I am not super fimliar with 70v systems. I thought they were designed for places like offices and retail stores that want to have background music and an overhead paging system. Will it be able to produce enough sound for my situation? What's the advatange of this vs a traditional system?
How many speakers would you recommend? How do yo deal with the transformer for each speaker? Does it attach to the wall as well?
Can you still use a volume control for each room?
Again, I can't thank you enough for your help!
Jason
In your situation with cinder block walls you will have a lot of reverb problems. I would place a speaker at each stall with a wall bracket. Your ceilings are too high for ceiling speakers.
You can use any speaker you want and might a 70 volt transformer by each speaker, or get speakers that already have transformer.
In your situation I would use mono and not stereo. In your situation that works best. If you want it loud you will need speakers bigger than 4.5 inches.
If you do not use a 70 volt system you will have to use impedance matching volume controls. This wastes a lot of your amp power.
With a 70 volt system you can wire with cheap bell wire and have no losses.
Now you can
distribute power to individual speakers, so some are louder then others.

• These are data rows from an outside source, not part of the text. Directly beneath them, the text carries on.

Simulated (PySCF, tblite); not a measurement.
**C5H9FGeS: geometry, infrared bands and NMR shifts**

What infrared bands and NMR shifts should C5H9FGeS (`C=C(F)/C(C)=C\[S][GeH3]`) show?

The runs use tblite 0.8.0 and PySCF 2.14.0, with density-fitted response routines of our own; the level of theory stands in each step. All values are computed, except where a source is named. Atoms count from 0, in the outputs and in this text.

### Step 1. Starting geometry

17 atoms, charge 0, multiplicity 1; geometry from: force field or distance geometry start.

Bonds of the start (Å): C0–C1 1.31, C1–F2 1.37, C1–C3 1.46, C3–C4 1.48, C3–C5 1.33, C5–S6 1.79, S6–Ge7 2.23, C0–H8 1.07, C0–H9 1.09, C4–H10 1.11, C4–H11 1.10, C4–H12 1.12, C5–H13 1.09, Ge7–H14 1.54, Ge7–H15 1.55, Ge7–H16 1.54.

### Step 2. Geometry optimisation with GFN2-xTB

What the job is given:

You take the power of your amp, and the sum of all the taps must equal the amp power, with a fudge factor for losses.
You can
control the volume to each room with a
stepped auto transformer control.
In your situation this is the way to go. It is safe and reliable and will do the job for you over the long haul.
Your volume will depend on your amp power, power handling of your speakers and their efficiency.
If you are not experienced you should consider a professional installer, although working with 70 volt systems is actually very straight forward. You just must understand the really very simple rules of the power distribution by transformer tap.